Markov models

2008-08-17 19:19

There is no homework to read or submit this week. However, I highly recommend that you experiment with markov.scm, which implements probabilistic inference using hidden Markov models.

The model is defined in hmm. Please change it to describe your favorite process: office work, politics, baseball, whatever. The Scheme functions best-path and path-best perform two different kinds of inference. The best-path function finds the most likely sequence of states, which is appropriate when the utility function gives no partial credit for even a slightly incorrect state sequence. The path-best function finds the sequence of most likely states, which is appropriate when the utility function gives partial credit for each correct state in the inferred sequence.

Here are some questions to ask:

Write a Scheme function to sample a sequence of states and observations from the probability distribution specified by hmm.
Using the function suggested above, implement inefficient (exponential-time) algorithms for best-path and path-best that nevertheless return the correct answer.
How does the output of best-path and path-best match or mismatch your expectations as you vary the model and the sequence of observations?
Can changing a single observation affect all inferred states?
Do best-path and path-best ever infer two different state sequences?
What is the time and space complexity of best-path and path-best in terms of the number of states in the model, the number of observations possible in each state, and the duration of the observation sequence?

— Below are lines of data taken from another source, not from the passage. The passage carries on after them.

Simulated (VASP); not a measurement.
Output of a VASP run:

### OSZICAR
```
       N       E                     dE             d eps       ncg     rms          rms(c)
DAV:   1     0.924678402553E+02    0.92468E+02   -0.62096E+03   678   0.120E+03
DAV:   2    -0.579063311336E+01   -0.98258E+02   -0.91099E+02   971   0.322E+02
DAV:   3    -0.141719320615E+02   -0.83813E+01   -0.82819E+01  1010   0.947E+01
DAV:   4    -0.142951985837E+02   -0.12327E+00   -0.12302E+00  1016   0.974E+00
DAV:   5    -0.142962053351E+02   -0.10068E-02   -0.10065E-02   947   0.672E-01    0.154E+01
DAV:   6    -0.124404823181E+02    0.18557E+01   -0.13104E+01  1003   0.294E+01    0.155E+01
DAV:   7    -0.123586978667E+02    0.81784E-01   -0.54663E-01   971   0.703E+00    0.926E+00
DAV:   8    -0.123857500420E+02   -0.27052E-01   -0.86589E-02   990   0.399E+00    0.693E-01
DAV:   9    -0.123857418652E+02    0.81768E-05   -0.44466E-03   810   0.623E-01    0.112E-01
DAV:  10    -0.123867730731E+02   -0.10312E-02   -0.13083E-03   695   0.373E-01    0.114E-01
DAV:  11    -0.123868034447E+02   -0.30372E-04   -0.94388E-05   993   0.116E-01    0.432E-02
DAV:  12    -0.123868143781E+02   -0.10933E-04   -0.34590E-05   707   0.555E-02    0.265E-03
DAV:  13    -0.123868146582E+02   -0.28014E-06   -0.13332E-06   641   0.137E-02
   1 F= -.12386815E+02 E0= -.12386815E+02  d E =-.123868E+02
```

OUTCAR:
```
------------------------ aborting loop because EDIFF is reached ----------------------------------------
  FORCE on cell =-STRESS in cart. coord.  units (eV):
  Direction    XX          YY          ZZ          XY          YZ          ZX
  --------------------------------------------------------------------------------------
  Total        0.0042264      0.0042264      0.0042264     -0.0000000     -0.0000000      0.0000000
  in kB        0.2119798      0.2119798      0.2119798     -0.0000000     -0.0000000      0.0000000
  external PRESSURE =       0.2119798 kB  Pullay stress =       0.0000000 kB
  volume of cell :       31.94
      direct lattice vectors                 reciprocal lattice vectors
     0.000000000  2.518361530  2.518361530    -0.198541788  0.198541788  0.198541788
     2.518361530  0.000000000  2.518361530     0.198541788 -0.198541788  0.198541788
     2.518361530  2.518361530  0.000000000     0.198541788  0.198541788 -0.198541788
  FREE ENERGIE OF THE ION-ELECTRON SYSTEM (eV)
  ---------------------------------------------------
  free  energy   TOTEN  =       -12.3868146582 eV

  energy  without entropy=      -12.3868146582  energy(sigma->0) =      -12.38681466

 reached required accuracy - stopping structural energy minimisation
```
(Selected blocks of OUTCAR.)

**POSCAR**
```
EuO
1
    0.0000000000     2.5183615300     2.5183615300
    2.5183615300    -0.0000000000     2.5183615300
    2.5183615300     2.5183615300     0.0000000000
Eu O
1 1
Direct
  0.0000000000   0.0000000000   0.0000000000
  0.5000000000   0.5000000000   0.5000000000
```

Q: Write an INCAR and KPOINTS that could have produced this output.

The remaining three questions address how the implementation fails to scale to longer sequences.

The probability of a sequence of observations or states is roughly inverse-exponential in the duration of the sequence. For example, doubling the duration about squares the probability. Confirm this statement with a concrete example.
Because the probability gets so small so quickly as the duration increases, the computer may approximate the probability of every state sequence by zero, which makes it impossible to check which sequence is most likely. Demonstrate this risk with a concrete example.
To avoid this risk, we represent probabilities using their log in practice. Change the code to do so.

Please tell me about any discoveries or problems you encounter!